ANZ and Macquarie Slash Fixed Home Loan Rates Ahead of RBA Decision

ANZ and Macquarie, two prominent Australian financial institutions, have recently made significant adjustments to their fixed home loan rates, a move that precedes the forthcoming Reserve Bank of Australia (RBA) cash rate decision.

ANZ, one of the country’s leading banks, has decided to reduce its one-year fixed rates for both owner-occupiers and investors who are repaying principal and interest. This rate cut, amounting to 0.25 percentage points for owner-occupiers and 0.15 percentage points for investors, marks ANZ’s first adjustment to fixed rates since October 2024. Similarly, Macquarie, recognized as Australia’s fifth-largest home loan lender, has also taken steps to lower its fixed rates. The bank has decreased its one-year rate by 0.20 percentage points, while adjustments of 0.16 and 0.10 percentage points have been made to its two- and three-year terms, and four- and five-year rates, respectively.

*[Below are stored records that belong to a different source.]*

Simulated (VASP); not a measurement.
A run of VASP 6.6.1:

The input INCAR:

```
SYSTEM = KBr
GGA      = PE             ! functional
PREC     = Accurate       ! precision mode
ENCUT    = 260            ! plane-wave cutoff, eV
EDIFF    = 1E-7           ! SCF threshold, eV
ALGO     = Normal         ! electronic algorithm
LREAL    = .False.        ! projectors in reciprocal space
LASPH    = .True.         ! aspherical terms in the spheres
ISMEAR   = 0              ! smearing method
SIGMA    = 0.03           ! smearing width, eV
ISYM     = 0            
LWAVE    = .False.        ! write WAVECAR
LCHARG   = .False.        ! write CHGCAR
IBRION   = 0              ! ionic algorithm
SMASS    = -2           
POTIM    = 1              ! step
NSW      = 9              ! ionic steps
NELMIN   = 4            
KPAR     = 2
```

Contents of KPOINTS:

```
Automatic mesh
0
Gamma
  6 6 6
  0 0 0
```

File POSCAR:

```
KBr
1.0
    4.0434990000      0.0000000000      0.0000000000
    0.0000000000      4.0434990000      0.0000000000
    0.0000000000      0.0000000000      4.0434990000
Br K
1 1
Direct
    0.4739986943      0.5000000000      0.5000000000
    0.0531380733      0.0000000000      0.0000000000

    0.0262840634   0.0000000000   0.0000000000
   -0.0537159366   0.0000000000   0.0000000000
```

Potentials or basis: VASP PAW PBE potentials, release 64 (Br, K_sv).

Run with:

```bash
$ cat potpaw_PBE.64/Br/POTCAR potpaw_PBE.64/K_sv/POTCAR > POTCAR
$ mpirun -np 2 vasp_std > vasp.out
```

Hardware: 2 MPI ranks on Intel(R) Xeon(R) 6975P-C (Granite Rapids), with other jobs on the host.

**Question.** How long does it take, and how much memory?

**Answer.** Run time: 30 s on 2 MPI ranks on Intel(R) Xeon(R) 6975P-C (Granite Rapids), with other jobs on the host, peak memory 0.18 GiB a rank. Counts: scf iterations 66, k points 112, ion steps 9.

These recent rate modifications by ANZ and Macquarie follow similar actions by several regional banks and credit unions, such as IMB Bank, Illawarra Credit Union, Greater Bank, and Newcastle Permanent, which have implemented reductions ranging from 0.05 to 0.30 percentage points across various fixed terms.

ANZ’s current one-year fixed rate for owner-occupiers now stands at 5.89%, positioning it as the second-lowest among the Big Four banks, trailing behind Westpac at 5.79%. It is noteworthy that ANZ’s rate adjustment places it below the average rate of 6.03%.

The adjustments made by ANZ and Macquarie are part of a broader trend within the banking sector, with NAB and Westpac having previously lowered their one-year fixed rates in response to the RBA’s cash rate cut in February. Commonwealth Bank also made revisions to its fixed rates shortly thereafter.

While the major banks have passed on the February rate cut in full to their customers on the variable rate side, some lenders, such as Virgin Money and BOQ Specialist, have chosen not to follow suit. Police Credit Union, on the other hand, has opted to apply a 25-basis-point reduction to most loans while reducing its lowest variable rate offer by 15 basis points.

These rate adjustments by key players in the Australian banking industry signal a proactive approach to aligning with prevailing economic conditions and customer demands. As the market awaits the upcoming RBA cash rate announcement, these moves by ANZ and Macquarie underscore the dynamic nature of the home loan landscape, where competitive rates and customer-centric strategies play a crucial role in shaping the financial services sector.